The net decrease in the comparative operating cash flow principally resulted from an increase in (1) amounts paid under the Company’s incentive compensation plans in 2010 versus 2009 for fiscal 2009 and fiscal 2008, respectively, (2) interest payments in the first half of 2010 primarily due to the interest payment on the 10% Senior Note borrowings by our principal subsidiary in June 2009, (3) advances, net, to AFA, an independently controlled advertising cooperative for the Arby’s restaurant system, under its revolving loan agreement from the Company, and (4) payments for estimated taxes as well as for certain state income taxes for which examinations are either completed or ongoing.  These changes were partially offset by the following which affected accounts payable: (1) a reduction in the amounts payable to the Wendy’s national advertising cooperative in the first half of 2010 as compared to the same period in 2009 due to changes in the timing and nature of amounts due, (2) a decrease in the number and amount of non-recurring items more typically included in accounts payable rather than accrued expenses, and (3) a decrease in the volume of transactions processed as received from third parties, due in part to the decrease in sales, for the 2010 first half as compared to the 2009 first half .
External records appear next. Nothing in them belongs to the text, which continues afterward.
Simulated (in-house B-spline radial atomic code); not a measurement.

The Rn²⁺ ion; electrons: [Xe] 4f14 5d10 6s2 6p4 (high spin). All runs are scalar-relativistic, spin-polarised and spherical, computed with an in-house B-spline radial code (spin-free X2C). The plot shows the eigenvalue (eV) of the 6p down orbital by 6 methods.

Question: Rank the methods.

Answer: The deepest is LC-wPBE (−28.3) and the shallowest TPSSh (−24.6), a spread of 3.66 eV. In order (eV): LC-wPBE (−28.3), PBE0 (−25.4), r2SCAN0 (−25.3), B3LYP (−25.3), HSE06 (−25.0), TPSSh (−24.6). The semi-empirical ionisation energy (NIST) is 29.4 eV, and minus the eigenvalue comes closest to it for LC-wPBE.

We expect continued positive cash flows from operating activities during the remainder of 2010.

 
29

 

Additionally, for the six months ended July 4, 2010, we had the following significant sources and uses of cash other than from operating activities:

 
·
Proceeds from the Term Loan of $497.5 million;
 
·
Repayment of $250.8 million of Wendy’s/Arby’s Restaurants amended senior secured term loan;
 
·
Payment of $215.0 million, including a premium of $15 million, to redeem the Wendy’s 6.25% senior notes;
 
·
Repurchases of common stock of $173.5 million, including commissions of $0.7 million, and $5.8 million of 2009 repurchases that were not settled until 2010;
 
·
Cash capital expenditures totaling $52.7 million, which included $9.7 million for the remodeling of restaurants, $3.0 million for the construction of new restaurants, and $4.6 million for software purchases. The remaining capital expenditures were primarily related to various technology projects and store maintenance capital expenditures;
 
·
Proceeds of $30.8 million, excluding interest, from the repayment and cancellation of the DFR Notes;
 
·
Deferred financing costs of $14.4 million; and
 
·
Dividend payments of $13.0 million.

The net cash used in our operations before the effect of exchange rate changes on cash was approximately $83.1 million.

Sources and Uses of Cash for the Remainder of 2010

Our anticipated consolidated cash requirements for the remainder of 2010, exclusive of operating cash flow requirements, consist principally of:

 
·
Cash capital expenditures of approximately $112.3 million as discussed in our Form 10-K;
 
·
Quarterly cash dividends aggregating up to approximately $12.5 million as discussed below in “Dividends”;
 
·
Scheduled debt principal repayments aggregating $8.8 million;
 
·
Potential repurchases of common stock of up to $79.5 million under the currently authorized stock buyback program;
 
·
Scheduled payments of $6.3 million pursuant to the QSCC and SSG co-op agreements;
 
·
Severance payments of approximately $1.4 million related to our facilities relocation and corporate restructuring accruals and $1.1 million related to the termination of certain senior Arby’s executives; and
 
·
The costs of any potential business acquisitions or financing activities.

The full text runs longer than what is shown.